Abundnce10
Abundnce10

Reputation: 2210

Scraping content from AJAX onclick pop-up

I'm attempting to scape information from this page using Python: https://j2c-com.com/Euronaval14/catalogueWeb/catalogue.php?lang=gb. I'm specifically interested in the pop-up that occurs when you click on an individual exhibitor's name. The challenging part is it uses a lot of JavaScript to make AJAX calls to load the data.

I've examined the network calls when clicking on an exhibitor and it appears that the AJAX call goes to this URL (for the first exhibitor in the list, "A.I.A.D. and MOD ITALY"): https://j2c-com.com/Euronaval14/catalogueWeb/ajaxSociete.php?cle=D000365D000365&rnd=0.005115277832373977

I understand where the cle parameter comes from (the id with the <span> tag), however, what I don't quite get is where the rnd parameter is derived. Is it simply just a random number? I tried supplying a random number with each request but the html returned is missing the actual content of the pop-up.

This leads me to believe that either the rnd attribute isn't a random number, or I need some type of cookie present in order for the actual data to come through in the request.

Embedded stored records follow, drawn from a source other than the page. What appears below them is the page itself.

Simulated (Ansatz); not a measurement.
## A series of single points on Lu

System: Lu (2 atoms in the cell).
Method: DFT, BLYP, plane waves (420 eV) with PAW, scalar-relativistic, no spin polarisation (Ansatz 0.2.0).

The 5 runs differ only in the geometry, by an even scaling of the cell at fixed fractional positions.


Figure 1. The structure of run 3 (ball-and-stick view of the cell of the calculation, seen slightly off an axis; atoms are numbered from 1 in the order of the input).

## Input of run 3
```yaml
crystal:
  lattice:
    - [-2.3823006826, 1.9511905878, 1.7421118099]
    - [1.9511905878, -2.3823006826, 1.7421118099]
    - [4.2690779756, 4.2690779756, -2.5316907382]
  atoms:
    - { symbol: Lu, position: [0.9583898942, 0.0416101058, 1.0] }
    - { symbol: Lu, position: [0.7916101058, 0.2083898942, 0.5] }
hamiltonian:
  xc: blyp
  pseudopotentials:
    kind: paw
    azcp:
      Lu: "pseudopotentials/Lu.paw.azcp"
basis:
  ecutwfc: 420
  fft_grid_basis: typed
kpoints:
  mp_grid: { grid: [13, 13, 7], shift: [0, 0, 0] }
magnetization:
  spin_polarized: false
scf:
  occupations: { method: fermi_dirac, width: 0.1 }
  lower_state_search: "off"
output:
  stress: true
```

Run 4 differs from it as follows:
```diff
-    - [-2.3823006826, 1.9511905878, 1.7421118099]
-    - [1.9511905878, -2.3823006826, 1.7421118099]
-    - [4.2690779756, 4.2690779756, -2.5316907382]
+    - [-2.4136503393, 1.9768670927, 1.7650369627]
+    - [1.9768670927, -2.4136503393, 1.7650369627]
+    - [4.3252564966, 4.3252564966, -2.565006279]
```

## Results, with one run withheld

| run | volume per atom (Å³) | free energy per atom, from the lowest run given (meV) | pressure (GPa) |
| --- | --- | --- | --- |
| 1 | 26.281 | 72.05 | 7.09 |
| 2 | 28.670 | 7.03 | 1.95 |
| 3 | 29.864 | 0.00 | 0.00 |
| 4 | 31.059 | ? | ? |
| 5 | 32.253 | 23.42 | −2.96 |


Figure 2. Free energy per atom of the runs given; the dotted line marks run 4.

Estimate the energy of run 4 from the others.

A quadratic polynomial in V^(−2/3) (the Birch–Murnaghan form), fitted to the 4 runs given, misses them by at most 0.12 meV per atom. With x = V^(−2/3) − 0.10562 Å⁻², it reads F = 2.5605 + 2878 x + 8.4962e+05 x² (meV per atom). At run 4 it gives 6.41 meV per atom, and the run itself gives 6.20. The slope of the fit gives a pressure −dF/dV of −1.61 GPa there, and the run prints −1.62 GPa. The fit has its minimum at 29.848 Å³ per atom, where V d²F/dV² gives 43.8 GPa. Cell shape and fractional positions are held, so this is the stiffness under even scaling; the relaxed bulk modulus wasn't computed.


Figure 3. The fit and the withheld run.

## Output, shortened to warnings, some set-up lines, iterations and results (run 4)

Here's my code so far, I'm using Requests and BeautifulSoup to parse the html:

import random
import decimal
import requests
from bs4 import BeautifulSoup

#base_url = 'https://j2c-com.com/Euronaval14/catalogueWeb/catalogue.php?lang=gb'
base_url = 'https://j2c-com.com/Euronaval14/catalogueWeb/cataloguerecherche.php?listeFavoris=&typeRecherche=1&typeRechSociete=&typeSociete=&typeMarque=&typeDescriptif=&typeActivite=&choixSociete=&choixPays=&choixActivite=&choixAgent=&choixPavillon=&choixZoneExpo=&langue=gb&rnd=0.1410133063327521'


def generate_random_number(i,d):
    "Produce a random between 0 and 1, with 16 decimal digits"
    return str(decimal.Decimal('%d.%d' % (random.randint(0,i),random.randint(0,d))))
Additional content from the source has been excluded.